5/10
Dreadful travesty of Stevenson masterpiece
13 July 2006
How bad can a movie get? This misguided swashbuckler was evidently intended as a boost for the legendary Errol Flynn's fading career. The cheesy acting (unbearable love scenes and supporting performances), "Brigadoon"-style costumes (what was it with those non-period tartan leggings and sparkling-clean pirate outfits?), and, worst of all, embarrassing script (with scarcely a trace of Robert Louis Stevenson) make one wish that Warner Brothers had junked the screenplay by Herb Meadow and additional dialogue by Harold Medford.

They might have done better instead to have adopted the 1951 Classics Illustrated comic-book adaptation by Kenneth W. Fitch (artwork by Lawrence Dresser) as storyboards and script. Seriously. The comic book had the distinct advantage of at least resembling the novel on which it was based, while the Flynn vehicle merely borrowed the title and a few characters' names while otherwise abandoning the source material.
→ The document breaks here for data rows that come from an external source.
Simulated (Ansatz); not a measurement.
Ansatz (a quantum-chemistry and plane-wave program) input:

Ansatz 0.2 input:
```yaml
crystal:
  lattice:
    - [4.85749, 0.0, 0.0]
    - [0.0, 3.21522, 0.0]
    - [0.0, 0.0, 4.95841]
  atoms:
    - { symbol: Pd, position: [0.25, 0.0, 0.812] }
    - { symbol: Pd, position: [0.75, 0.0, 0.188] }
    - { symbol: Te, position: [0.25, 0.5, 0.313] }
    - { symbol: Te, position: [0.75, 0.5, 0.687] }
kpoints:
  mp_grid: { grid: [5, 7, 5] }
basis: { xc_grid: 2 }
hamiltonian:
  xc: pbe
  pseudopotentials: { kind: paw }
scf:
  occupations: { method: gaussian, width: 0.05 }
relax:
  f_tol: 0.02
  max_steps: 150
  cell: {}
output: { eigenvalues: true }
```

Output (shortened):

It's unfortunate, because, as many critics and readers are discovering, "The Master of Ballantrae" is one of Stevenson's finest works of fiction -- a tragic psychological study of human duality and fratricidal hatred. This celluloid travesty strips the novel of every vestige of nuance, gets every relationship wrong, makes each character wooden, and turns even the piratical interlude tedious. Robert Louis Stevenson deserved better. So did Errol Flynn.